There have been some nods to the Shatner-verse in the main continuity, and vice-versa. In fact, the events of The Ashes of Eden were directly referred to in the novel-verse as recently as Cast No Shadow. However, for the most part, the Shatner-verse and novel-verse have too many incompatabilities (Janeway's fate, history of the Titan, the date of Bajor's admission to the Federation, ect) to have a shared continuity.

Nonsense. Have you seen the shows all these Trek novels are based on? In the universe that allows "True Q" and "The Q and the Grey", "Minefield and "Balance of Terror", Voyager's slow warp speed vs. TOS' ultra-fast one etc. to co-exist, everything seperataing the Shatnerverse from the Destinyverse is extremely minor. In fact, other than Janeway's death (let's just bump the year of Captain's Glory back to 2380 and we're good), they're laughable and very easily ignored.
 
There have been some nods to the Shatner-verse in the main continuity, and vice-versa. In fact, the events of The Ashes of Eden were directly referred to in the novel-verse as recently as Cast No Shadow. However, for the most part, the Shatner-verse and novel-verse have too many incompatabilities (Janeway's fate, history of the Titan, the date of Bajor's admission to the Federation, ect) to have a shared continuity.

Nonsense. Have you seen the shows all these Trek novels are based on? In the universe that allows "True Q" and "The Q and the Grey", "Minefield and "Balance of Terror", Voyager's slow warp speed vs. TOS' ultra-fast one etc. to co-exist, everything seperataing the Shatnerverse from the Destinyverse is extremely minor. In fact, other than Janeway's death (let's just bump the year of Captain's Glory back to 2380 and we're good), they're laughable and very easily ignored.
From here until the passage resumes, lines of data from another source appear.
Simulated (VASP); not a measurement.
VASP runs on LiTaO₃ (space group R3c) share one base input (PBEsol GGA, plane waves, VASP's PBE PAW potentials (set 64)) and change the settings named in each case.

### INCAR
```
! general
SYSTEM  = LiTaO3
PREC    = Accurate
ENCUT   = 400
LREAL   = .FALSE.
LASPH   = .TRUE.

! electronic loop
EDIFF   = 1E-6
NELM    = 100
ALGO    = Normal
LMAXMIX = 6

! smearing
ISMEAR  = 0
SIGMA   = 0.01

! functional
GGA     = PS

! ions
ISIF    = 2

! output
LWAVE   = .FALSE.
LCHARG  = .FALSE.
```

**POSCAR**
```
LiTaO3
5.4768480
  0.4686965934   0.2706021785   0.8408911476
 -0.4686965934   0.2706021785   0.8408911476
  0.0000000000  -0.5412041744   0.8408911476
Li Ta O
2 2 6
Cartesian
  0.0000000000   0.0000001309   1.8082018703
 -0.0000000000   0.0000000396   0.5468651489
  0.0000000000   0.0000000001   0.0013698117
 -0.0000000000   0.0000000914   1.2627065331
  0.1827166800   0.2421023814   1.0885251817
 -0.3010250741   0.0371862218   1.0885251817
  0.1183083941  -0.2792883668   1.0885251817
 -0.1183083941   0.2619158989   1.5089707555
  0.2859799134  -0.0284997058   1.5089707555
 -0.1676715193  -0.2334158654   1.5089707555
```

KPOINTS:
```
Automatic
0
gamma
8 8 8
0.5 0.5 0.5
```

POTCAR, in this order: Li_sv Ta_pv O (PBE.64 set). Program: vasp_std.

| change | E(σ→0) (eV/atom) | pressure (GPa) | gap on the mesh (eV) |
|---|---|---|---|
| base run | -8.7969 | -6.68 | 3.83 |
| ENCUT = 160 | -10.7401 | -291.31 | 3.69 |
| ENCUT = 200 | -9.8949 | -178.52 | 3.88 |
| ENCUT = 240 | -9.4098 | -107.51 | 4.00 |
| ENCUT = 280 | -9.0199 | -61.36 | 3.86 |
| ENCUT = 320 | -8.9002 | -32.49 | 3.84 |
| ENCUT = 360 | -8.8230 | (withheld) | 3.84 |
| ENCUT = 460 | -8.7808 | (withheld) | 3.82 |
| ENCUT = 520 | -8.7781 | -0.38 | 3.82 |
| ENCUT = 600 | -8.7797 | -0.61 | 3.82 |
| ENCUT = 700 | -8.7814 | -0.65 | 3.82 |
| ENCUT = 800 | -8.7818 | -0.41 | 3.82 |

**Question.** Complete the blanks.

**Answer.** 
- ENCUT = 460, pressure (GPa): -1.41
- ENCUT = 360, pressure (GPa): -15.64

I agree. When I read a date in a Trek Novel I don't break out the continuity guide to see if it fits, I just kind of nod and go: "Oh yeah, this must have happened around about then, then." Unless Kirk comes across Data or something similar, I haven't encountered any genuine discontinuities which discount the idea that Kirk's adventures couldn't happen in the same timeline as the primary novel continuity, other than the fact that characters don't run around going: "OMG did you hear what Kirk did?!?" which was basically how televised Trek handled the situation, as well. I mean, Picard saved the galaxy like a dozen times but you never had him come across a character who was like: "OMG you're the guy who has saved the galaxy a dozen times!"
 
I enjoyed the original trilogy thoroughly. The destruction of the A, the USS Monitor, Kirk's resurrection. Lots of great moments and great tales but these stories fit in poorly. The mirror universe novels started well but Preserver got wierd and ended stupidly. I got the impression Kirk's wife's death occurred due to Shatner's grief over his wife. After Preserver, I was done with these books.
 
As a series, or as the entire 9 book "mega arc", these books are fun and exciting IMO (although in a "wish-fulfillment" sort of way).

As for the individual books, I thought the original "trilogy" (as it consisted of 3 separate novels) was great, with the Mirror Universe trilogy topping it IMO due to it telling a meatier 3-part story (though the ending and Preserver as a whole was a bit underwhelming). The last Totality trilogy was very lackluster IMO

I'd rank the individual novels from top to bottom:
Avenger
Ashes of Eden
Spectre
The Return
Dark Victory
Preserver
Captain's Blood
Captain's Glory
Captain's Peril
 
While reading William Shatner's books I wondered if I was the only one who would have wanted the Shatnerverse brought into the mainstream continuity? For the most part his first trilogy seems to be generally liked around here with with the two following trilogy's debatable. In the interest of full disclosure Captain Kirk is my favorite character tied with Spock, but would you have liked Kirk alive and kicking in the 24th century with the rest of the characters and popping into novels with the occasional adventure?
NO! Kirk died in the Nexus, and DID NOT come back as Chuck Norris.
 
^Oh, he came back. But he's SO badass now that no-one outside of Shatner's own novels dares speak of his recent exploits.
 
James Kirk has never met the true undying badass.... Rory Williams!

The Borg tried to assimilate Rory once. He got better.